Sometimes, Nagios users are unable to login to the Nagios XI web interface when trying to establish a connection to the Nagios XI server via an SSH tool such as putty.
Here at Ibmi Media, as part of our Server Management Services, we regularly help our Customers to solve Nagios related errors.
In this context, we shall look into the causes and tips to fix it.
The following factors can trigger this error;
i. Incorrect/Lost password for the nagiosadmin user.
ii. When SELinux enabled.
iii. In cases where apache service is not running.
iv. If firewall is blocking port 80.
v. When the mysqld service is not running or there are crashed database tables.

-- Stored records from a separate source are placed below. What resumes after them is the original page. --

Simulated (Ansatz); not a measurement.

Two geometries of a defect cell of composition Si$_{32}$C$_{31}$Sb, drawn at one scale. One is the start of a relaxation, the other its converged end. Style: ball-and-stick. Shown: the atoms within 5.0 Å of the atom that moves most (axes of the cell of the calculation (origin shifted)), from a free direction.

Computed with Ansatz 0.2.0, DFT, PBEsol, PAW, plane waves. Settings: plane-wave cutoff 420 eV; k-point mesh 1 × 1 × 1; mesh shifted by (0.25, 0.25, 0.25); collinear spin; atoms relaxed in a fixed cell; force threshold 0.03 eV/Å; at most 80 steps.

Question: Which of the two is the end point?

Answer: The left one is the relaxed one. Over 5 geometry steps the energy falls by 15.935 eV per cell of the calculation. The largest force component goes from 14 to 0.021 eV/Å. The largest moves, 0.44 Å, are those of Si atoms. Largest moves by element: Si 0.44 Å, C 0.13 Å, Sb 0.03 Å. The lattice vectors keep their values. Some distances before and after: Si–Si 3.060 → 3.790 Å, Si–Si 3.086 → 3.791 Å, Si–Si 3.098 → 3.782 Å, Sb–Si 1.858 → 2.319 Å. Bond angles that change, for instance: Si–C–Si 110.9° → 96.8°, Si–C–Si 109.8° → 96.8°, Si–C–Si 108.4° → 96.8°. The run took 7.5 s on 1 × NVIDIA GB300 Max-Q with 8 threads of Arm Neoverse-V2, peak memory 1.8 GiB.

vi. The postgresql service is not running or the database is not accepting commands.
vii. Other products installed that use Postgres may need their databases vacuumed.
The most common reason for the error in the process of logging into the web interface is when using a wrong password for nagiosadmin.
In this case, you will need to rest the nagiosadmin's password in such cases.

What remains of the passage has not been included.